Give It Good
November 28, 2012 § 9 Comments
My birthday was last Friday, the day after Thanksgiving. We don’t make a big deal over birthdays in our house; more specifically, we don’t make a big deal over birthday gifts in our house. I received precisely three material objects for my 41st birthday: From Fin, a paper mache snake. From Rye, a round of elm with holes drilled to hold pens on my desk. From Penny, a hand carved spoon of apple wood. In the evening, we ate leftover pumpkin pie from the previous day’s gathering, and Penny made ice cream from our own cream and eggs and our friend’s maple syrup, and I am happy to report that my new spoon did its job exceedingly well. In the morning, I helped a friend slaughter a pig and went rabbit hunting with Rye. I honestly can’t remember what I did in the afternoon, which either means it wasn’t very memorable, or that I’m getting old. Probably a little of each.
We have pretty much – though not entirely – abandoned obligatory gift-giving in our household in favor of spontaneous gifting, often in the form of things that hardly resemble our culture’s contemporized expectation of what constitutes a gift, and I am constantly reminded what a powerful thing this can be. The day before Thanksgiving, a friend stopped by on his bicycle with a card he’d drawn; inside the card was a note expressing his gratitude for our friendship, and on the back was a poem. I can promise you there is nothing anyone could have bought me at any black Friday salebration that could have made me feel half as damn good as it did to get that card, and I think this was in part because it was totally unexpected. It was an expression of appreciation completely unsullied by obligation.

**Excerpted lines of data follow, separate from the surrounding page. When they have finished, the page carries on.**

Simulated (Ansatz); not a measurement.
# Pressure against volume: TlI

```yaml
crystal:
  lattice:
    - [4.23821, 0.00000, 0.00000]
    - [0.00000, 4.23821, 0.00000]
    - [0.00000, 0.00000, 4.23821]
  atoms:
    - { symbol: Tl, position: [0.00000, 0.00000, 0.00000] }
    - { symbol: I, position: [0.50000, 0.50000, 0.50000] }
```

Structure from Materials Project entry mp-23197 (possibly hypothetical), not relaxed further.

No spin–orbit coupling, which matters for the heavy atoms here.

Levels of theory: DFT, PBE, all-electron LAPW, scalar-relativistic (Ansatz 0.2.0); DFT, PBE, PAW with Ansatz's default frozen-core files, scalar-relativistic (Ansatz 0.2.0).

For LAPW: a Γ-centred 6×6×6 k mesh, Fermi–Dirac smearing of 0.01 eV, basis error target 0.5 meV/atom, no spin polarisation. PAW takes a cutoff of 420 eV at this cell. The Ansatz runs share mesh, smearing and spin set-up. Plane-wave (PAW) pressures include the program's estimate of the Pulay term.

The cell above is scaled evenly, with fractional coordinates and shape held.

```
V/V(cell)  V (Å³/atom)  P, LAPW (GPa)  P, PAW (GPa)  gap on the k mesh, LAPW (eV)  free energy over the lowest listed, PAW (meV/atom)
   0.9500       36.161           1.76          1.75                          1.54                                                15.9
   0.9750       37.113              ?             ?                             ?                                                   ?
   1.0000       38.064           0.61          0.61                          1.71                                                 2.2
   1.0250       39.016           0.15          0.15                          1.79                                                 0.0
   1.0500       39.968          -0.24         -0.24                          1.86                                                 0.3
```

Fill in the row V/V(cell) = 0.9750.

I have been thinking about this an awful lot, particularly in the context of the rampant consumerism associated with the season. So many gifts, so much shopping, and so often done begrudgingly, out of sheer obligation. This does not mean the people exchanging these gifts do not genuinely care for one another; in only means they are capitulating to cultural expectations in a way that diminishes the giving. Everyone expects gifts this time of year, and everyone knows that the gifts they receive are given, at least in part, because they are expected to be given.
I tend to shy away from offering overt advice in this space, because I generally believe that advice unasked for is advice best not given. Still and all, here is a radical notion: Stop giving gifts when they are expected or, at the very least, make them materially minimal. Instead, give in ways and at times that are entirely unexpected, that carry no sense of obligation and are therefore pure in their intent. And give of what your family and true friends really want and need: You. Your time, your art, your words, your simple gratitude for having them in your life. Things that can’t be bought, that have a value that is at once unmeasurably small and boundlessly infinite.
And if this isn’t what they want? Give it to ’em anyway.